Running Splunk Infrastructure in AWS
In my earlier post, I wrote about running Splunk infrastructure in Google Cloud. The challenge of having to replicate it in AWS was too good to resist. In this post I’ll tackle how Splunk architecture can be be implemented using a IaaS solution.
On Premise Architecture
The general architecture of Splunk when running from on-premise consists of following resources and artifacts that are used -
- Indexer Cluster storing and indexing the data.
- Search Heads to query the data.
- Indexer Master to manage the licensing.
- Heavy Forwarders to manage the data flow from the Forwarders.

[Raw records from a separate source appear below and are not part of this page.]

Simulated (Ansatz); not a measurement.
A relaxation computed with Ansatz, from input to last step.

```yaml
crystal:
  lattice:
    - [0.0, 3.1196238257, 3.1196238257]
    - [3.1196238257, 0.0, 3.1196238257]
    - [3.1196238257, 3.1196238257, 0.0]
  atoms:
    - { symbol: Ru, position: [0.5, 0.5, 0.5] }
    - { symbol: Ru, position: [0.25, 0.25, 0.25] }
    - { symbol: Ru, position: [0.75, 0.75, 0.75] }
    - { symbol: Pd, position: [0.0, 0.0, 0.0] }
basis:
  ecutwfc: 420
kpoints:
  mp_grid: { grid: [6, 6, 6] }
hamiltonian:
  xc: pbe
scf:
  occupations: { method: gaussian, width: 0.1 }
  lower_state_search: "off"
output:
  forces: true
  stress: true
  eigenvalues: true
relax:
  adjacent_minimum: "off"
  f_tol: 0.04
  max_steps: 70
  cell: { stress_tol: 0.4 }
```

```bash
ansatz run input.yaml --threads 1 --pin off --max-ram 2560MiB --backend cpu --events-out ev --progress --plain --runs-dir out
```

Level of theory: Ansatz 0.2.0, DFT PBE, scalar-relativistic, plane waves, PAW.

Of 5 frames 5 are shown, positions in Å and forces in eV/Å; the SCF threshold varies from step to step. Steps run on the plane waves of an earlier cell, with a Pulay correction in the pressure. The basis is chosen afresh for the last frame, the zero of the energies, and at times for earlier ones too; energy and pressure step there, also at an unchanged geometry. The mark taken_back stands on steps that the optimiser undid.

So the architecture would look something like this-
For the brevity of this solution I’ve kept the storage perspective of of this post.
AWS Infrastructure
Transporting the architecture to AWS it would look something like this -
I’ve spread the architecture over 2 Zones to provide some redundancy and this could be spread over 2 Regions to provide even more redundancy. The Splunk infrastructure is being run from a Private Subnet to avoid public access. A jump host in the public subnet provides the access to the Splunk Instances in Private Subnet. I’ve used the jump host to transfer the Splunk software that will be installed on the Indexers, Index Master, Search Heads and Heavy Forwarders. All of the instances are of the same configuration t3.medium running Ubuntu with 30GB of EBS storage added to them. For simplicity, I’ve had the Search Head and Index Master run from the us-east-2a zone.
I’ve utilized the default NACL in this and the Security Groups associated with the Splunk instances have the following ports allowed — SSH(22), Splunk Replication(9887), Port for Indexing Receive and Forward on Heavy Forwarder(9997) and Web admin access for Index Master and Search Head(8000 and 8089).
The Index Master being in Private Subnet I’ve exposed it using a ALB(Application Load Balancer) via port 8000. The Heavy Forwarders are exposed from the same ALB via port 8001 for east-2a and 8002 for east-2b.
Configure Splunk Servers
Configuring the Splunk Servers requires the configuration file to have the same password as it is required for Indexer clustering. After the splunk instance has been started the password will be hashed. Below is the screenshot of the servers that have been configured and created in different zones.
To expose the Index Master and Heavy Forwaders via ALB, I’ve created an individual Target Groups(TGs). These Splunk services are exposed on the same port i.e. 8000.
A single ALB exposes 3 different TGs, the ALB is configured to utilize 3 different ports. The Index Master is being exposed using port 8000, the SH1 on 8001 and SH2 on port 8002.
The ALB should have a unique DNS name on creation associated with it that can used to access Splunk Servers. Since much of the configuration is done in via the server.conf file in the servers, once the Index Master starts up, the servers should show up in the Index clustering view. Please note that for the Splunk Servers I’ve used private IP addresses to configure them in the server.conf as these IP address are not changed on restart.
The Index Master will show up the following IP address in the Index Clustering panel.
The Search Head tab will show the Search Head Server.
The Heavy Forwarders have been configured with the receiving and forwarding ports in addition to that, the Indexers have been configured with the Heavy Forwarders in respective zones to transfer the data.
Heavy Forwarder east-2a
Heavy Forwarder east-2b
Summary
To summarize the solution, EC2 instances are utilized as Indexers as part of Index cluster, Search Heads and Heavy Forwarders. For the storage EBS clocks can be utilized and as required they can be added. The actual setup may not use an Internet Gateway and the log and events from Universal Forwarders will be internal and not using Internet.